UNLOADING BANANAS, TAMPICO.

RURALES (MOUNTED POLICE) AT VERA CRUZ.

And now we are on the plain of Mexico, ringed round with small cone-shaped hills, a plain of burnt-up grass on which small stunted cattle, horses and donkeys were wandering, disconsolate, to find the greenest spots. Here and there is a swampy place, and round where the water had dried the slaty blue soil showed up in patches broken by the giant flat-faced, oval leaf of the Nopal cactus, which is to Mexico what the rose is to England, figuring in the national arms—viz. an eagle perched on the Nopal with a writhing snake in its talons. By the rail side runs a dusty road, and along this trot Indians, the men with packs on their backs, the women with babies slung on their backs, while shabby dogs scout around the party. Here is a waggon drawn by two mules jolting into the suburban markets, and there is a mule loaded with empty pulque-tins, his master seated literally on the animal's tail, returning from his midnight visit to Moctezuma's city. It is all very picturesque, and a little sad, as we rumble past the shabby Indian wayside huts, and tiny brown boys and girls stand naked in the stony gardens to wave us a greeting. All the Indians on the plain here look so unprosperous, and the starved, ignoble nature of the place adds to one's impression of the desolate life of a once great race.

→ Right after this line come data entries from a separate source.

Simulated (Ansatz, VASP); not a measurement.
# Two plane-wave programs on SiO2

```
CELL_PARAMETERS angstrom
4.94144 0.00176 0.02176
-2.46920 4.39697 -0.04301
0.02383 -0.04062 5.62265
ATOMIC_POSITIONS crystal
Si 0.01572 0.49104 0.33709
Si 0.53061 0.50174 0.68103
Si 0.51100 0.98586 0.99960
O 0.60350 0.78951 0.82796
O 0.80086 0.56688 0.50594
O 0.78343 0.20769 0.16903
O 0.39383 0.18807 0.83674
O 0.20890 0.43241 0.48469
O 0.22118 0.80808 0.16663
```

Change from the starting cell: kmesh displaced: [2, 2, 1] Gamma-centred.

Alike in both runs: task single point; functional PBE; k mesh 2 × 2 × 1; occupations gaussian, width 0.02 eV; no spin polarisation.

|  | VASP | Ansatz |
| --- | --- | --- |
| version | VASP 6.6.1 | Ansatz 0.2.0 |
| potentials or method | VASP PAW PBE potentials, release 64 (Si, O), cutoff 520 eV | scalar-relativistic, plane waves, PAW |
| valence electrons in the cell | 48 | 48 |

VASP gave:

But now we are nearing the plain's edge. Sparse huts of adobe and the tents of rags stretched on crossed poles are giving place to stone houses. Pretentious churches, gardens rich with fruit trees, mills and factories, sidings occupied by heavily loaded luggage-trains, and the crowds which board our cars at each station mark our approach to Mexico City. We rattle on through miles of squalid suburbs, over level crossings where frowsy gatherings of half-naked Indian women and children watch, with animal apathy, the progress of the train, till as eight strikes we enter the city lying within a ring of volcanic hills.

Viewed from the car window there is nothing in the least impressive about Mexico City. A dreary stretch of commonplace Spanish houses, flat-roofed, unrelieved by cupola or minaret, by tower or spire. The station is as dull: a melancholy wooden structure, oval-roofed, somewhat like the biggest engine-house at Crewe or Swindon. The first hint that we are in a most unpromising land is the discovery that there is no refreshment-room where breakfast can be had. But the Mexicans, we remember, do not breakfast, and a shabby yellow door labelled "Café" leads into a very squalid room where, at a wooden table, cups of coffee and a basket of yesterday's or the day before yesterday's rolls are brought to us by a slatternly big-bosomed Mexican dame, who has not yet washed or combed her hair, and whose dirty, ungirt, betrained cotton dress and cloth slippers, trodden down at the heels, make an unattractive picture.

There are three types of cabs in Mexico City; the blue, the red, and the yellow. The first charges the unwary voyager a dollar (two shillings) for one and three-quarter miles, for which the red's fee is but half. In cleanliness and comfort there is nothing to choose between the two. The yellow cab is pestilential, as its fluttering quarantine paper flag suggests. It is ramshackle and verminous, and, having earned an ill-name, is dying out, destined soon to be as extinct as the dodo. We hired a red cab, and rattled off through cobbled streets, lined with small shops, broad, well-pavemented but garbage-littered, into the heart of the city.